On Wednesday 14 July 2021 20:32:27 Weaver wrote:

and I snipped to the important part:

> On 15-07-2021 09:32, Polyna-Maude Racicot-Summerside wrote:
> > But FOSS has no impact on the benefits to this solution, moral is
> > not part of it.
>
> Wrong!
> The code is open so any intervention is recognised by a hundred
> thousand and one eyes.
> Bugs get fixed in a fraction of the time other software takes, putting
> it off till six months down the line (minimum!), when a little
> production downtime creates leeway.

Open source does not always impose those scheduling things. I am on 
several other open source mailing lists, and in one case I have 4 
machines running the projects git master software, so I see code commits 
daily and can report bugs long before it gets to the average users 
machine, some of which are more than powerfull enough to kill or mame 
forever if they do something wrong unexpectedly. I play the part of the 
canary in the coal mine, and have reported bugs, and had a fix compiled 
and installed on my machines in as little as 2 hours. 3 times in about 2 
decades is pretty good compared to Redmond's product. Even the kernel 
developers, who comprise at least 100 sets of eyeballs, rarely take more 
than 2 or 3 days to hash out a fix. If you build your own kernels that's 
fine, but the distro's test 500+ times compared to your one machine, so 
it does take time for such to actually reach a repo and your package 
manager to pull it into your machine.

Windows track record in that department is at least 100x worse. 

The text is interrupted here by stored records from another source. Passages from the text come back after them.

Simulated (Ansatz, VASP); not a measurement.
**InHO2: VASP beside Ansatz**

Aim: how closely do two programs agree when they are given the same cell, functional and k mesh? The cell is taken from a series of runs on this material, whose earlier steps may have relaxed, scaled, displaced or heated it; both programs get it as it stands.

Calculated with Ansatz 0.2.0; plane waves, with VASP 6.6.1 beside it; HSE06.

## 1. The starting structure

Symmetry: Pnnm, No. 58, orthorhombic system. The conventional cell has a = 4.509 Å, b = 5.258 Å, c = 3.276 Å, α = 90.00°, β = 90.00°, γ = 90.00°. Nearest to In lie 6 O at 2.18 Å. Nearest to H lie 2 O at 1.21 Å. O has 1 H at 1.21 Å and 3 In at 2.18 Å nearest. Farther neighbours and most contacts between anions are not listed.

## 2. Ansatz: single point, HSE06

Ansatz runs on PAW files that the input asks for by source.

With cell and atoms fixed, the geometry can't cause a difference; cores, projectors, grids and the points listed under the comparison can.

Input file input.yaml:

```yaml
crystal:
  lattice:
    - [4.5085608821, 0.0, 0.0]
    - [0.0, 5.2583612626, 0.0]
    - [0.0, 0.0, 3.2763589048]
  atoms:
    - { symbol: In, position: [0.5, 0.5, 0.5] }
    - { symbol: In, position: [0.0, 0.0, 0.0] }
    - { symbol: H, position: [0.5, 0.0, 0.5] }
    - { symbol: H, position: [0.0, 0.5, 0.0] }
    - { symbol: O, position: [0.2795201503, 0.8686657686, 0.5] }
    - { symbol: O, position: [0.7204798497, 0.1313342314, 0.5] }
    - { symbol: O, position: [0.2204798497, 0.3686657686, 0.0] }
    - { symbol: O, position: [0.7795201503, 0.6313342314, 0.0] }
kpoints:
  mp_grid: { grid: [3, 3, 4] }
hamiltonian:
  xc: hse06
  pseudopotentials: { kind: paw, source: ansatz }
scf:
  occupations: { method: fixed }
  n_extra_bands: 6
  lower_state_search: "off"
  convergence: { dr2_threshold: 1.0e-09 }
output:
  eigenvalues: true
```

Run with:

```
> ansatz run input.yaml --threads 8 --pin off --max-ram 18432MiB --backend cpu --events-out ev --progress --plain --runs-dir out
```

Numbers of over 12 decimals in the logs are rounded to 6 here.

MBA's are the major reason Windows exists today, they have deep pockets 
that can be sued if it screws up. Linux, generally speaking is free, not 
even beer money in some pockets, nothing there if you did sue. But an 
MBA never makes a mistake because he/she/it always has to have someone 
to sue. Even if it actually is the MBA's mistake.

Understand that, and you'll be well up on seeing whats wrong with today's 
business environment.

[...]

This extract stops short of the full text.